A proportion of the blame lies with the staging, which gives rise to some dubious interpretative decisions. The audience sits in banks on both sides of the long central acting area. Director John Crowley has tried to make a virtue of the fact that the transitions from one play to another have to happen in full view by presenting the three plays in a seamless flow. So, at the end of Riders to the Sea - Synge's bleak Lorca-like focus on the desolation of a family of women who learn that they have now lost all their menfolk to the waves - Stella McCusker's grim, heart-breaking mother suddenly slaps the corpse of the son she has been laying out with such ritualistic dignity; the actor springs up and, to loud whoops and a jaunty communal dance, the action segues into the mischievous black comedy of the same author's The Shadow of the Glen.

You can see the reasoning behind this. Shadow begins with a most unorthodox wake (just an isolated woman and the body of her elderly unloving husband, who is only pretending to be dead to test her fidelity). So why not modulate into this with an abrupt gleeful wake for a playfully resurrected man? Well, one objection is that, for me, the effect felt like a desecration and betrayal of the tragic mood so austerely established in Riders. Second, the woman's bitter, curmudgeonly husband (Lalor Roddy), popping into bed at the start and lying doggo, made a point of letting us see that this was a con trick, which robbed the play of the surprise element built into it by Synge. It's rather as though Hermione were to tip the audience the wink that she wasn't really just an inert statue at the start of the great coming-to-life scene in The Winter's Tale.
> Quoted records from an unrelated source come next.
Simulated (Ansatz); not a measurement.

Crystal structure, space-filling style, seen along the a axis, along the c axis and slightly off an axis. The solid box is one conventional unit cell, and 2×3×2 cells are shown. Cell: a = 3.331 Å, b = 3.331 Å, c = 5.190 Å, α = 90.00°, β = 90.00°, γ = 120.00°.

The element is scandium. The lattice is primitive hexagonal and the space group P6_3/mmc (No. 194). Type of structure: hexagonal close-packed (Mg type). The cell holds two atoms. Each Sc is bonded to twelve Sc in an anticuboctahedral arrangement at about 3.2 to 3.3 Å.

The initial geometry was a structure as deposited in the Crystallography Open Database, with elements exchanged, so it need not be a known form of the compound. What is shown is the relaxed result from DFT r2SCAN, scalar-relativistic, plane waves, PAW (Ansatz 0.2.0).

Mairead McKinley is excellent in both plays, as the more intense and confrontational of the daughters in Riders and as the wife, driven first to pained shrewishness by her mean-minded spouse and then into the arms of a shy, visiting tramp with the poetic gift of the gab. People who enjoy the comedy of current wunderkind Martin McDonagh will find here the wonderful genuine article he ruthlessly imitates. But Shadow and Riders combined prove to be a far from ideal preparation for the final piece, Yeats's Purgatory - a passionate, starkly abstract demonstration of sin recycling itself through the generations. It's a great play, like some compressed, ghastly and ghostly negation of the redemption-over-time in Shakespeare's late romances. But it made more of an impact when it was given as part of a recent Yeats season at the little Pentameters Theatre in Hampstead. Here, it's in the right Company but the wrong company.